It was a promise made – and kept – to a son being deployed to Iraq.
On Sunday, that promise is being recognized at The 33rd National Memorial Day Concert on PBS.
Hours before deploying to Iraq in November 2003 – and just three months before he was killed by a roadside bomb – Army 2nd Lt. Jeffrey Graham called his parents. He had one request – no matter what happened to him, never stop talking about Kevin.
Kevin was Jeffrey’s brother. Kevin, a 21-year-old ROTC senior cadet at the University of Kentucky, died by suicide in June 2003.
“When Jeffrey called us, he said, ‘Promise me that you will keep doing what you’re doing,’” said Mark Graham, a retired Army major general and director of the Vets4Warriors program at the Rutgers University Behavioral Health Care National Call Center. “‘There are too many Kevins in the world that need help.'”
Graham and his wife Carol have never stopped talking about Kevin. And they help “Kevins” every day.
Helping thousands
Vets4Warriors was founded in 2011 as a national peer support program. Originally part of the National Guard and the Department of Defense, the nonprofit organization now operates independently of the military.
“If one person is helped by our work, then it’s all worth it,” said Graham, also the executive director of the National Call Center at Rutgers.
Since its inception, the Vets4Warriors center has logged more than 89,000 consecutive hours of answering the phone line within 30 seconds.
Last year, the program’s peers helped about 8,000 veterans and active-duty soldiers, and over the last decade thousands have reached out to the center for services, mental health assistance and other resources.

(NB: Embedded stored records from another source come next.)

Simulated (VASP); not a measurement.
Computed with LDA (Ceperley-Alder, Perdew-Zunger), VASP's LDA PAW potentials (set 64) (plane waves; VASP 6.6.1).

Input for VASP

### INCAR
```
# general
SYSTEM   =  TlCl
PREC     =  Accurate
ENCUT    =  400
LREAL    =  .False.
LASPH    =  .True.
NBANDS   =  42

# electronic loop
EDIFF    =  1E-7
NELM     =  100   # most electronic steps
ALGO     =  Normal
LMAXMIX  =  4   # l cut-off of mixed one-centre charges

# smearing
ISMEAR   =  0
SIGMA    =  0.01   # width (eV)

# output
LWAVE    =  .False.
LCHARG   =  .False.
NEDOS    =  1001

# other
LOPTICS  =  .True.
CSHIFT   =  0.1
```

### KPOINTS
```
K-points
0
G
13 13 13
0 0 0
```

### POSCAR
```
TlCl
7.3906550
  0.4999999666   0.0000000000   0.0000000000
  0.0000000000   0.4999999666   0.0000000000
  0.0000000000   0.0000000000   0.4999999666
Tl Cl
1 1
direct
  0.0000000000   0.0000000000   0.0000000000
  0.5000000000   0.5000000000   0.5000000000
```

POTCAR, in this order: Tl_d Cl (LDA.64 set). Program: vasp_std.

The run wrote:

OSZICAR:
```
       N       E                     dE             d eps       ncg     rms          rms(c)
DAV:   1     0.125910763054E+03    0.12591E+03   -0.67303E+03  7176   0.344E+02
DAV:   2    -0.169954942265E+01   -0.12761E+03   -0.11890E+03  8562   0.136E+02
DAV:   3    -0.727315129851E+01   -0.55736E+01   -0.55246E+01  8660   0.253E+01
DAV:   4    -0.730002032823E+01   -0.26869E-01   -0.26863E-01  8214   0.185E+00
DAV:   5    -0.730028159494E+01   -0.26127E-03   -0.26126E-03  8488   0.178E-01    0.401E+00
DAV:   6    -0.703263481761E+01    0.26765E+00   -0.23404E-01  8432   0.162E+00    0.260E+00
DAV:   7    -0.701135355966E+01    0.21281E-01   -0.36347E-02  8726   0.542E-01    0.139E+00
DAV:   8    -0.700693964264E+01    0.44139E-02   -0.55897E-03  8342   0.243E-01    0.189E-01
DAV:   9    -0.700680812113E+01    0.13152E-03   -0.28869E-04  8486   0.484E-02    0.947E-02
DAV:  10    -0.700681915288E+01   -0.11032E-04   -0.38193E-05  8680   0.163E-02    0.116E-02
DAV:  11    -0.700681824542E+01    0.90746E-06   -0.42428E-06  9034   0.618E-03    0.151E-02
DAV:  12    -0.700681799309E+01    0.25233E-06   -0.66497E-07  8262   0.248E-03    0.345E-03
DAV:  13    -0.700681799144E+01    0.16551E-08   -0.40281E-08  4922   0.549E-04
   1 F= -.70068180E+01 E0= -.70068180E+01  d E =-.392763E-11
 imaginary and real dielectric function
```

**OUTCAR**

“The majority of those individuals are new, and that’s key to understanding our reach,” said Graham, who retired from the military in 2012 and came to Vets4Warriors in 2013. “You don’t become a member of Vets4Warriors. You come through the ‘door’ and our goal is to help you thrive and keep going. Our mission is to ensure that no military member, serving or veteran, ever feels alone. We don’t want anyone out there to be alone anytime 24 hours a day. We want to support callers before their circumstances reach a point of crisis. They always know they can call reach out and talk to a veteran live.”